Interestingly, the undercut valves do two different things with the different heads. With the 291 heads, the straight-stem valves perform better. But when the carb and intake are added the flow numbers are virtually the same. This shows that the two-barrel carburetor becomes the choke point and the undercut valves no longer have any detriment to the flow. In this situation the undercut valves would definitely be a better option (if cost isn't a factor) because the reduced weight will allow better high-rpm valve control with no tradeoff on flow efficiency.

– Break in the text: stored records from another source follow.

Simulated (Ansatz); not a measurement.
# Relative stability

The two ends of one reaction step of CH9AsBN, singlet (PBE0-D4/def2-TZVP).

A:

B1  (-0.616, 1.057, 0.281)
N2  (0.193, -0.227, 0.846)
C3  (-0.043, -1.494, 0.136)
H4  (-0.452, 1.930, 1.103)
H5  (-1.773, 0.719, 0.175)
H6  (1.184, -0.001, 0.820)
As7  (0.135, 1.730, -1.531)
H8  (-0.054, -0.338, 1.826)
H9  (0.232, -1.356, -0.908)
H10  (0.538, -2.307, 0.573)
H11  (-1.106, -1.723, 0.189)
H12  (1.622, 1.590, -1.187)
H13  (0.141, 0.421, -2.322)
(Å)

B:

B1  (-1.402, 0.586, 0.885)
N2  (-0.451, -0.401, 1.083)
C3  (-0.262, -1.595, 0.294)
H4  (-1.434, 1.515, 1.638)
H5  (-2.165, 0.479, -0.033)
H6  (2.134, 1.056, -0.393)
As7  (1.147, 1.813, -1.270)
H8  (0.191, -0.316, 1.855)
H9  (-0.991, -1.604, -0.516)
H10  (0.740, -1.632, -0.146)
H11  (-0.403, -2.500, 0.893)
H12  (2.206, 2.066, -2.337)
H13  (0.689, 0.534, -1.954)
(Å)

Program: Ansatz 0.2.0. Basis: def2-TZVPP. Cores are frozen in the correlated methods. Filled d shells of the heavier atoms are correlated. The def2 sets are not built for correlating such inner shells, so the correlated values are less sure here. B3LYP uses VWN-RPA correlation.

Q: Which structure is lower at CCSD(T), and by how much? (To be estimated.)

But, for some reason the undercut valves actually flow better on the bare 462 heads than the straight-stem valves. However, when the carburetor and intake are added to complete the intake tract, the straight-stem valves perform better. We aren't sure exactly why this happens, but it does prove that it's always better to look at entire engine systems as a whole versus several small components individually. If you tested only the cylinder head and the undercut valves on a flow bench without looking at how adding the carburetor and intake manifold affected the intake tract, you would mistakenly be led to believe that the undercut valves are the better option.

Wet Flow
The wet-flow setup works off of the flow bench and uses a liquid flowing through the head to show how fuel reacts as it moves past the face of the valve. This is only a visual test, there are no numbers or measurements involved. Also, although the tube is several inches long, during wet-flow testing you should really only look at how the liquid behaves right around the face of the valve and the combustion chamber. UNCC

A comparison of how fuel (in green) flows through the 462 cylinder head as the intake valve opens. The first shot is with the valve at 0.150 lift, the second shot is at 0.300 lift and the final shot is as 0.450 lift. Woroniecki points out that as lift increases, accumulation of the "fuel" on the surface of the combustion chamber around the valve decreases. This should result in a more efficient burn. UNCC

Head Specs
  462 291
  Intake Exhaust Intake Exhaust
Valve Dia. 1.94 1.5 1.94 1.5
Stem Dia. 3.43 3.43 3.43 3.43
Throat Dia. 1.59 1.305 1.59 1.305
Seat Angle 45 45 45 45
Port Volume (cc's) 171 75 171 76
Avg. Port Width 1.074 1.303 1.092 1.322
Avg. Port Height 1.927 1.405 1.950 1.373
Port Length 5.0445 2.506 4.899 2.546

Port Mapping
Port mapping is also done on the flow bench. This time Dallman placed a pitot tube in different areas of the port and measured the amount of flow. Then he entered those numbers into a program that created a color-coded map showing the rate of flow through the port. A map like this can show you the areas of the port that move air most efficiently.

As you can see with the maps, the intake ports of both heads flow air most efficiently across the floor. This is consistent with most heads of this type. But the 291 head is capable of flowing air across the floor at a faster rate than the 462 head both at medium and high lift.